Whittemore has taught in MTSU’s Department of English since 2016, most often leading first-year composition courses and general education literature courses. This fall she’s adding creative writing to her teaching schedule.
“I love teaching that English 1010 class because I love helping students,” the professor said. “The students are figuring out a new relationship to writing, and I love helping them with that, helping them develop a more positive relationship to the writing process.
“I tell them, ‘You may not love writing at the end of the semester, but if you just don’t hate it, I feel like I’ve accomplished something. Just learn to tolerate it. You’re going to have to write things your whole life. You can have a better relationship with that process that’s going to serve you in the long run.'”
Whittemore’s acclaimed poetry collection, “Glass Harvest,” was published in 2016. Her poems, which have earned multiple awards, have appeared or are forthcoming in The Gettysburg Review, Blackbird, The Missouri Review Poem of the Week, Cold Mountain Review, and elsewhere.
She’s also the reviews editor at Southern Indiana Review literary magazine and holds an undergraduate degree from University of Illinois Urbana-Champaign and master’s degrees from Lewis & Clark College and Southern Illinois University Carbondale.
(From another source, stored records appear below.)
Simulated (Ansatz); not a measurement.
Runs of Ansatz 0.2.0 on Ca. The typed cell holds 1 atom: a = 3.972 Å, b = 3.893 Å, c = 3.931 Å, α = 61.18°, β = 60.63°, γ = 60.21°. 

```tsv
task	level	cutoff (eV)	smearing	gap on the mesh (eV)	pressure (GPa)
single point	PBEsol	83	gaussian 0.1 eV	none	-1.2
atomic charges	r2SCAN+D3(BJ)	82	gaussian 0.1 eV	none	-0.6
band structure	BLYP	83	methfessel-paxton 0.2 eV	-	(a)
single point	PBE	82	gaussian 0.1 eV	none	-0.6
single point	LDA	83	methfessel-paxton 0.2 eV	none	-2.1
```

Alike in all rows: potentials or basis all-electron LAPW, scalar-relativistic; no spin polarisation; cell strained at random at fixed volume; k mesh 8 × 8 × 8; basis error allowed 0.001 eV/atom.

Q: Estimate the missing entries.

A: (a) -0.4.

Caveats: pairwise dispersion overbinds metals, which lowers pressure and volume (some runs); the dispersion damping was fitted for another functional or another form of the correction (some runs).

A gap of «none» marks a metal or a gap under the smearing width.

Her appointment as a Poet Laureate Fellow for the Academy of American Poets will run into the next year. Like her peers in this year’s honorees, the next 11 months are looking quite busy, too.
“It’s one of those things that one door opens and a lot of other doors appear, so you never know what one good thing leads to,” she said. “I’m excited to connect with more people in the community and see what we can make happen. I’m happy to listen.”